It is no secret that the nations of the East are the victims of the inhumane exploitation conducted by the Western world. Even in the 21st century, the so-called global village is still exploited by the West through technological and financial means. Dr. Shashi Tharoor is an Indian diplomat, politician, and author from a region heavily exploited by the British Raj between the mid-19th century to 1947 AD. A region that currently houses two of the world’s most populous nations is the region of the Subcontinent or modern-day South Asia. One of the most notable works of Dr. Shashi Tharoor, “Inglorious Empire: What the British Did to India,” focuses on the British Empire and its dark history of colonialism, especially within the South Asian region.
The book provides an extensive analysis and critical examination of the British Raj in India, highlighting the inhumane acts committed by the corporate leaders of the British East India Company and the post-1857 mutiny in which the British monarchy took over and continued the tradition. The book also focuses on the War of Independence (1857) and its aftermath, a major turning point in history. The author also gives his views and perspective on the reasons that led to the rebellion and its aftermath. The author raises the issue of the long-lasting impact of British rule on South Asia and the remnants of British traditions and rules that are still present in the current structure of the nations that were once part of the British Empire. The author not only focuses on the history of the Indian subcontinent but also highlights the complexities and the permanent scars caused by the British Raj that are still present in the current South Asian region. The book calls for the readers to have a deeper understanding of colonial history and how it is affecting the region to this very day. The author, in a way, wants the acknowledgment of the Western world, particularly the British Monarchy, to admit their past colonial atrocities in order to achieve true reconciliation between the British Monarchy and the nations of South Asia.

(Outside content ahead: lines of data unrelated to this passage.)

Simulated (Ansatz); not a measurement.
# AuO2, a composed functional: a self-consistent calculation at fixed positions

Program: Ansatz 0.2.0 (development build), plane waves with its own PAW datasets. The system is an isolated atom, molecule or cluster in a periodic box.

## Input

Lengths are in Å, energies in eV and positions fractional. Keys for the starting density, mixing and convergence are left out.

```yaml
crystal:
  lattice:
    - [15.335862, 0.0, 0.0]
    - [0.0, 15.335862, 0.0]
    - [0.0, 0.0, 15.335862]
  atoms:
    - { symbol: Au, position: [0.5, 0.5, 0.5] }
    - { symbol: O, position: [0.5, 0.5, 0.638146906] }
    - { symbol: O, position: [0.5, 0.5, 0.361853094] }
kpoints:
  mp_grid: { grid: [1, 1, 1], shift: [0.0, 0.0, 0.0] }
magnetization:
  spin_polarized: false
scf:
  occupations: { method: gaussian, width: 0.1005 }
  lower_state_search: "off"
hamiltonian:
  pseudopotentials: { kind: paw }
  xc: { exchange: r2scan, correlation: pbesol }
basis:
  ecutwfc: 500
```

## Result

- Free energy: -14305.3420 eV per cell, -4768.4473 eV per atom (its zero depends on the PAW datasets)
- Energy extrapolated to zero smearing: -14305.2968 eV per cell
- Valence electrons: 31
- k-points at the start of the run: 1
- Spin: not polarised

In the end, the work of Dr. Shashi Tharoor provides an extensive examination of the colonial world and its dark secrets, which still haunt us to this day. The author provides the readers with a persuasive exploration of the dark times of South Asia rather than a simple history lecture, allows the people of the current South Asian region to explore their hidden scars caused by the British Monarchy, and also reminds the current British Monarchy of their forgotten colonial crimes that are needed to be addressed by the current monarchy in order to achieve true reconciliation between Britain and the current generation of the Subcontinent. The book is a vital read for anyone trying to understand the colonial history of the Subcontinent, especially the people of South Asia whose ancestors were exploited by the British Raj and how their exploitation affected the current generation of the Subcontinent.